Tuesday, 15 July 2025
Written by MYTHEO

Key Takeaways
- Trump’s Megabill, signed July 4, 2025, marks a strategic policy pivot. It prioritizes capital and cuts welfare, a focused approach over broad economic expansion.
- Tax relief is selective: strong for businesses and high earners, but modest for most. Spending shifts to defense, bypassing infrastructure, and slashing key social programs.
- For investors: corporate tax breaks could fuel equities. Yet, rising debt pressures bonds with higher yields. Energy markets are split: negative for fossil fuels due to oversupply, but even more negative for renewables with direct incentive cuts.

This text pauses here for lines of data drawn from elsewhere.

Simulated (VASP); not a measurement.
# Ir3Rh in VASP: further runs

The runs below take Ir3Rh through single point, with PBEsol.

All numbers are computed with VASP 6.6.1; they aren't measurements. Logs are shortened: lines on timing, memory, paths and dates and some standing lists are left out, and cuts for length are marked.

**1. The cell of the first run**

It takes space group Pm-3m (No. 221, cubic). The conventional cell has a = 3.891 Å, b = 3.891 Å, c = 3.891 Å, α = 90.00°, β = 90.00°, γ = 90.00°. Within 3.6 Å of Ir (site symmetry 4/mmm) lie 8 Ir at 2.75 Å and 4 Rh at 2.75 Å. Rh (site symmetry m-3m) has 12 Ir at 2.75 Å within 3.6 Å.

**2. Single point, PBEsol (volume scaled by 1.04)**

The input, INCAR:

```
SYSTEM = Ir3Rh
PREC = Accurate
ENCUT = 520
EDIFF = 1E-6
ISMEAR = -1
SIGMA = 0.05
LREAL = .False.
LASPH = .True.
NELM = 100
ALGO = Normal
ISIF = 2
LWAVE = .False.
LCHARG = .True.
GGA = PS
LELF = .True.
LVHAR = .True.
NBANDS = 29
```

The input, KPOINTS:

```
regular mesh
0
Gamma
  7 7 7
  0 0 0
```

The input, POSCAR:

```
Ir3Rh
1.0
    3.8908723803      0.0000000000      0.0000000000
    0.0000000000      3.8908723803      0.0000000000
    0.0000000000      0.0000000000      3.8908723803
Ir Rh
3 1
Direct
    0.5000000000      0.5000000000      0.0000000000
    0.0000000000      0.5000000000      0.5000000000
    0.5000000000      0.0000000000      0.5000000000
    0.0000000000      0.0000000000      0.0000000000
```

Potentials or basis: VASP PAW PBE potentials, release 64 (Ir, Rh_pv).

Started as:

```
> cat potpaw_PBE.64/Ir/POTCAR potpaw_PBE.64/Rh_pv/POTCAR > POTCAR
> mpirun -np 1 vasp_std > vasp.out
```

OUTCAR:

While global tariffs continue to dominate headlines, President Trump's second term has introduced another sweeping policy move: the One Big Beautiful Bill Act, widely referred to as the "Trump Megabill." Signed into law on July 4, 2025, this expansive legislation brings significant changes across tax policy, federal spending, energy priorities, and social welfare programs.
A Look Back: The TCJA of 2017
During his first term, Trump’s signature legislative win was the Tax Cuts and Jobs Act of 2017 (TCJA). The law permanently lowered the corporate income tax rate from 35% to 21%, while allowing full expensing of business equipment purchases through 2022 to encourage capital investment.
On the individual side, the TCJA reduced tax rates across all income brackets, including a cut in the top marginal rate from 39.6% to 37%. However, these personal tax cuts were scheduled to expire after 2025.
Starting in 2022, the TCJA also changed how companies deduct research and development (R&D) costs, requiring amortization over five years instead of allowing immediate deductions. This shift has been especially unpopular among businesses focused on innovation and growth
Key Highlights of the Trump Megabill
Rather than introducing new taxes, the Trump Megabill offers a series of targeted incentives aimed at stimulating business investment and strengthening US competitiveness.
Key provisions include:
- Reinstatement of 100% bonus depreciation for equipment purchases
- Reversal of the TCJA’s R&D amortization requirement, allowing immediate deductions
- Expanded deductions for capital expenditures related to the construction of manufacturing facilities
These incentives apply retroactively to projects that began after January 19, 2025, and remain available for investments launched before January 1, 2029.
Impacts on Individual Taxpayers
On the personal tax front, the Megabill focuses on extending existing relief rather than introducing new cuts. The most notable change is the permanent extension of the 2017 tax rates. Without this measure, the top marginal rate would have reverted to 39.6% in 2026. Under the new law, it remains at 37%, preserving one of the most significant features of the original TCJA for high earners.